Before I review Berkeley author Michael Pollan’s latest book Cooked: A Natural History of Transformation, here’s a throwback book review I did of Pollan’s book The Omnivore’s Dilemma for San Francisco’s Mensa publication, the Mensa Intelligencer back in May 2008.
If Mensans were to ‘get Michael Pollan’ about what they ate (or in other words—really think about what they consume), their eating habits would radically change. Michael Pollan’s The Omnivore’s Dilemma is billed as “a natural history of four meals,” but it is about much more than food. UC Berkeley Graduate School of Journalism professor Michael Pollan begins the book closely examining the omnipresence of corn in the modern American diet. Pollan then goes beyond the territory traversed by other books like Eric Schlosser’s Fast Food Nation, by not only critiquing the unsustainable American practices of large-scale corn farming and PETA-angering Concentrated Animal Feeding Operations, but by offering alternatives to these destructive systems.
Pollan explores the benefits and drawbacks of industrial organic, and the burgeoning movement of ‘local organic’ quite popular here in the Bay Area. Pollan looks beyond the rosy labels in the market and actually goes to the factories where our food is produced. Pollan writes, “The Judy’s label had always made me picture a little family farm, or maybe even a commune of back-to-the-land lesbians up in Sonoma.” But Pollan later finds out that Judy’s eggs are produced out of a big operation called Petaluma Eggs, an operation he was denied access to due to concerns “about biosecurity.”
Pollan writes about how gardening and other self-sustaining practices like knitting are still popular in our highly industrialized society, and he expresses the American need to rectify the producer-consumer disconnect. “Evidently we want to be reminded how the fundamental processes that sustain us, by now hidden behind a globe-spanning scrim of economic complexity, actually work. It may be little more than a conceit at this point, but we like to think of ourselves as self-reliant, even if only for a few hours on the weekend.”

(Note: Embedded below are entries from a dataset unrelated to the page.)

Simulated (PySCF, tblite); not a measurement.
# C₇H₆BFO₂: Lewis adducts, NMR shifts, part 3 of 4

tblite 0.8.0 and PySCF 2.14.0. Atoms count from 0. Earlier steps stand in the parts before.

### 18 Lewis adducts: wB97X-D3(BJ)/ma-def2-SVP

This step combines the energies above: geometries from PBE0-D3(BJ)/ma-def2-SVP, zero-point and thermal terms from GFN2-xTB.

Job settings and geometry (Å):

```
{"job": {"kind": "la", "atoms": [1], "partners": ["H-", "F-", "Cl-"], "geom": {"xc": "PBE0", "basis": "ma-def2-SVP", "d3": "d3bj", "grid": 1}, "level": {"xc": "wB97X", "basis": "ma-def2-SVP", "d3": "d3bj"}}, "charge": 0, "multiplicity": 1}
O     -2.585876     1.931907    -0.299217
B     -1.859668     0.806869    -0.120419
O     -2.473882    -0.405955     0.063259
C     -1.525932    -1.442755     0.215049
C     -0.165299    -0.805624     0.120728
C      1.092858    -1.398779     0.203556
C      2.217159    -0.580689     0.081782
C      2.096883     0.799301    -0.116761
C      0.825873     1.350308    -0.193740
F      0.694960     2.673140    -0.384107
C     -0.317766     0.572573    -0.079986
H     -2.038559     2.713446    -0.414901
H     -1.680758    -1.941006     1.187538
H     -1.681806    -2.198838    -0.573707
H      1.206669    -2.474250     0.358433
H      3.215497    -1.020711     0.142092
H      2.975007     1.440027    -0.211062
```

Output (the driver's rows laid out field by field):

The want to “eat a meal in full consciousness of what was involved” leads Pollan, an investigative food journalist, to hunt wild pigs in a remote area north of Healdsburg, CA. His motley crew includes his “foraging Virgil,” Angelo Garro, “a stout, burly Italian with a five-day beard, sleepy brown eyes, and a passion verging on obsession about the getting and preparing of food,” and Jean-Pierre, “a Frenchman who works as a chef at Chez Panisse” who wore a “green felt Alpine fedora with the feather (a hat he managed to wear without so much as a trace of irony) and a pair of tall black riding boots.”
After hunting, Pollan admits, “I enjoyed shooting a pig a whole lot more than I ever thought I should have.” Pollan’s joy at his first kill is later complicated by feeling ashamed of killing a living creature and celebrating next to the pig’s carcass with an ecstatic look on his face that reminded him of the photos from Abu Ghraib.
Pollan tackles many complex issues with diligence, intellectual rigor, and a humor that should appeal to many Mensans. Pollan even complicates things for vegetarians and vegans, noting that no one is innocent because countless field mice and other creatures are killed in the harvesting of wheat and soybeans that make up much of their diets.
Pollan raises many difficult questions throughout his book, which made him turn vegetarian, and then go back to eating meat consciously. But Pollan’s book is not a new fad diet book, or a dry treatise on farming legislation. It is an incisive look at “our national eating disorder,” and Michael Pollan’s solution to this disorder is for Americans to consume consciously.